Legal Ways to Beat SoCal Speed Limits

Chip Yost, KTLA News
November 20, 2008
LOS ANGELES -- If you've had it with lead-footed drivers paying no attention to the posted speed limits on your street, you may want to read the rest of this article before calling your city council representative to complain.
"People throw up their hands ... and say: 'We've complained about speed and what did you do? You increased the speed limit! That doesn't solve the problem,'" said Councilman Dennis Zine, recounting the numerous times he's confronted the issue.
Also, if you're one of those lead-footed drivers, you'll probably want to read the rest of this article before paying that ticket.

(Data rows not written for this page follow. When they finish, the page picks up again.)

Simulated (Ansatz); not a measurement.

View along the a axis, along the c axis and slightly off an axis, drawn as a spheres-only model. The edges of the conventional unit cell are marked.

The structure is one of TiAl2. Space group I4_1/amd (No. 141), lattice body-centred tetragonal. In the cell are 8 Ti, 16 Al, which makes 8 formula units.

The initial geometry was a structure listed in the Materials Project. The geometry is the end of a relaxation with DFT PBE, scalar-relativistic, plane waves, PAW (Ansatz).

"If you look at the statute and know a little bit - just a little bit - about the law, you have a chance of prevailing in your traffic ticket," said defense attorney Sherman Ellison, who specializes in fighting traffic tickets.
Both the speed limit and the speeding ticket are connected to California's speed trap laws.
Laws that say if cops are going to enforce speed limits using radar or laser guns, then those speed limits need to reflect the speed most people are driving.
In other words, if engineers go out to your street and find most of the cars are driving 42 miles per hour in a 35 mile per hour zone, then the speed limit needs to be raised.
That means, complaining about speeders on your street could back fire.
"Basically, if 85 percent of the cars are traveling at that speed, that's what they're going to post it at.
Other circumstances may come into play where they can reduce it, but normally, they'll go by that 85 percent factor," Councilman Zine said.
That's why when Councilman Zine asked LAPD to start using more radar on Wells Drive, the result was a proposal by the Los Angeles Department of Transportation to raise the speed limit from 30 miles per hour to 35 miles per hour.
The proposal has drawn protests from many people who think the whole system for setting speed limits needs to be changed.
"It's hard to believe it's from reasonably intelligent people responsible for transportation.
I mean, it's complete voodoo to think that by making something legal you've done away with the problem," said Stephen Box, a consultant to different neighborhood councils that have been fighting such speed limit increases.
Box is currently protesting speed limit increases being proposed for Wells Drive and a number of other city streets, and supports a change in state law that would set new rules on how speed limits are determined.
But like it or not, for now it's the law, and knowing a little bit about how it works could help you.
For instance, knowing that Victory Blvd. between Valley Circle Blvd. and Shoup Ave. has been surveyed, while the section of Victory Blvd. just east of Shoup Ave. has not, could help you get out of a ticket if a police officer using a radar or laser gun pulls you over for speeding on the section of the road that hasn't been surveyed.
List of Surveyed Roads

The court loses jurisdiction, the officer is incapable of testifying, and they cannot present evidence," defense attorney Ellison says. However, Ellison says the more common way to get out of a speeding ticket is to argue that the posted speed limit on a street that has been surveyed is wrong.
He says you do this by asking to see the speed survey data collected by city engineers and figuring out what the "critical speed" is - that is, the speed that 85 percent of cars traveling on a street are driving.
Ellison said on Laurel Canyon between Mulholland and Ventura Blvd., he's gotten about a half a dozen speeding tickets thrown out over the years by showing that the critical speed indicates that the posted speed limit should be 40 miles per hour, not 35 MPH as it is currently posted.
"The posted speed limit is illegal and they can't use radar or laser, and that has been time and time again...cases that have been dismissed in the courts based upon the speed limits have been too low," Ellison said.
Engineers at the Los Angeles Department of Transportation (LADOT) acknowledge that the critical speed on that section of Laurel Canyon is 40 miles per hour, but they argue that other factors such as limited visibility because of the many curves on the street and the lack of sidewalks make it appropriate - and legal - to keep the speed limit at 35 miles per hour.
Whatever the case, none of this means you can ignore with impunity the posted speed limits on city streets.
The law only says police can't use radar or laser guns to enforce speed limits on streets that haven't been surveyed.
Police can still use other methods - such as pacing - to determine your speed and give you a ticket.
As for the speed limit increase proposals on streets like Wells Drive, those are still in limbo.
Stephen Box wants the city to wait for a possible revision to state law that is being discussed before making the changes.
Councilman Zine also supports changing state laws, and today introduced a motion at city council supporting a review of how to improve the way speed limits are determined.